This will be the place to evaluate the entries for IF Comp.
Warnings: there will be spoilers. This is from a first-time IFComp reviewer, so there will be the Good, the Bad and the Huh?
Note: I will start out with those that I am more familiar with (both authors and language medium).
Remark: There seem to be many nautical and murder-mysteries this year. Perhaps it’s a common theme?
Updates to come soon!
20 Exchange Place (done)
All Hands (done)
All Hands Abandon Ship (done)
All the Troubles Come My Way (done)
Antony & Cleopatra: Case IV: The Murder of Marlon Brando (done)
Artful Deceit (done)
Bali B&B (done)
Barcarolle in Yellow (done)
Beat Witch (done)
Bright Brave Knight Knave (done)
Citizen Makane (done)
CODENAME OBSCURA (done)
Creative Cooking (done)
Death on the Stormrider (done)
Detective Osiris (done)
DICK MCBUTTS GETS KICKED IN THE NUTS (done)

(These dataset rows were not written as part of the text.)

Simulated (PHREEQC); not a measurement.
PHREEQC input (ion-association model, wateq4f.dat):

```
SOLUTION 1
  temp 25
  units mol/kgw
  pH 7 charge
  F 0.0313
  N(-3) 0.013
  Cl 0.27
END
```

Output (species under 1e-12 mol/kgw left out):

Dr Ludwig and the Devil (done)
Eat the Eldritch (done)
The Engima of Solaris (done)
Escape your psychosis (done)
The Finders Commission (done)
Fix Your Mother’s Printer (done)
For Eternity, Again and Again (done)
Gestures Towards Divinity (done)
The Gift of What You Notice More (done)
Hand Me Down (done)
Have Orb, Will Travel (done)
Help! I Can’t Find My Glasses! (done)
How Prince Quisborne the Feckless Shook His Title (done)
In The Details (done)
Into The Lion’s Mouth (done)
LAKE Adventure (done)
Lake Starlight (done)
Last Valentine’s Day (done)
Last Vestiges (done)
The Library of Knowledge (done)
The Little Match Girl 4 (done)
The Long Kill (done)
Magor Investigates… (done)
Milliways: the Restaurant at the End of the Universe (done)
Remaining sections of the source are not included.